@libc @byron @zensaiyuki @natecull @jauntywunderkind420 @loke
There are TK erlang bindings. About ten years ago, I ported a large prolog project to erlang (though I didn't, and still don't, really know erlang) & wrote a fair amount of gui code related to that.
But, thing is, the GUI toolkit itself was not erlangy. It was a binding to tk, which is C++ and really intended to be embedded in tcl. So, for instance, it wants to be single-threaded with an event loop.
@libc @byron @zensaiyuki @natecull @jauntywunderkind420 @loke
Maybe I used Wx rather than Tk. I don't really remember. It's still sort of the same issue.
And, of course, 'antiquated' is kind of funny because the ideal we're reaching for (properly message-based OO GUI toolkit) is... in smalltalk 78.
@zensaiyuki @libc @byron @natecull @jauntywunderkind420 @loke
The underlying implementation of smalltalk for the alto turned messages into method calls for performance reasons. From what I understand, the language itself didn't break the message paradigm despite this, & graphics programming was async-friendly. (But, my familiarity with it is currently mostly second-hand.)
@zensaiyuki @enkiv2 @libc @byron @jauntywunderkind420 @loke
Right! That's one the things that fascinates me. Berners-Lee writes WWW on a NeXT, which at least advertised itself as object-oriented, and if this factoid is true then he writes it heavily relying on NeXT's OOP framework...
... But no trace of that framework and its objects extends over the network. Isn't that odd? And interesting?
Naively one would expect WWW pages to have been serialised NeXT object classes. They very weren't.
@zensaiyuki @enkiv2 @libc @byron @jauntywunderkind420 @loke
For comparison: from the same era, Microsoft Word .doc files of early 1990s were *massively* more OOP than the Web. They were literally just collections of objects but *because* they were just RAM dumps of objects they were unsuited to traversing multiple systems.
And MS thought they'd beat the Web because they were OOP and 'modern' and Web wasn't, until around 1995.

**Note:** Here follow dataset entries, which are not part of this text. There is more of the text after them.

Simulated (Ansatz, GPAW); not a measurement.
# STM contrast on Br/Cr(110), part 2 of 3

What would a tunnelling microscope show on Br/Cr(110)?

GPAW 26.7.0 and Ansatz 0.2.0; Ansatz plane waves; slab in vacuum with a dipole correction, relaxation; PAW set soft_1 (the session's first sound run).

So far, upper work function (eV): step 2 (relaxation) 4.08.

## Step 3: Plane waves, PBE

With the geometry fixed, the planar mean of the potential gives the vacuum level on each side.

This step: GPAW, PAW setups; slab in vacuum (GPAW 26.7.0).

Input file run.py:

@a_breakin_glass @zensaiyuki @enkiv2 @libc @byron @jauntywunderkind420 @loke
Right. I think that's the part that still niggles at me. Why *did* objects end up just being an implementation detail, when the whole idea of an object was 'here is a small machine that is a thing'?
'An object is a thing' *seems* to make intuitive sense. BUT!
The BIG but is that an object is generally 'a thing you can't give to anyone'.
To 'give' an object you have to radically destructure it. Parse to text etc.
@a_breakin_glass @zensaiyuki @enkiv2 @libc @byron @jauntywunderkind420 @loke
So as a programming paradigm, objects seems.... not to be as universal as it wanted to be.
Something about objects seems to weld them to very specific machine contexts that they can't be easily unwelded.
Data formats that can be easily transmitted, and survive multiple systems, seem to be very non-objecty.
This doesn't seem to be what any of the OOP proponents ever wanted. But why couldn't they see that?
@zensaiyuki @a_breakin_glass @enkiv2 @libc @byron @jauntywunderkind420 @loke
I really like that idea of inverting the application state into a message-like thing that the client holds as a ticket and sends to the server.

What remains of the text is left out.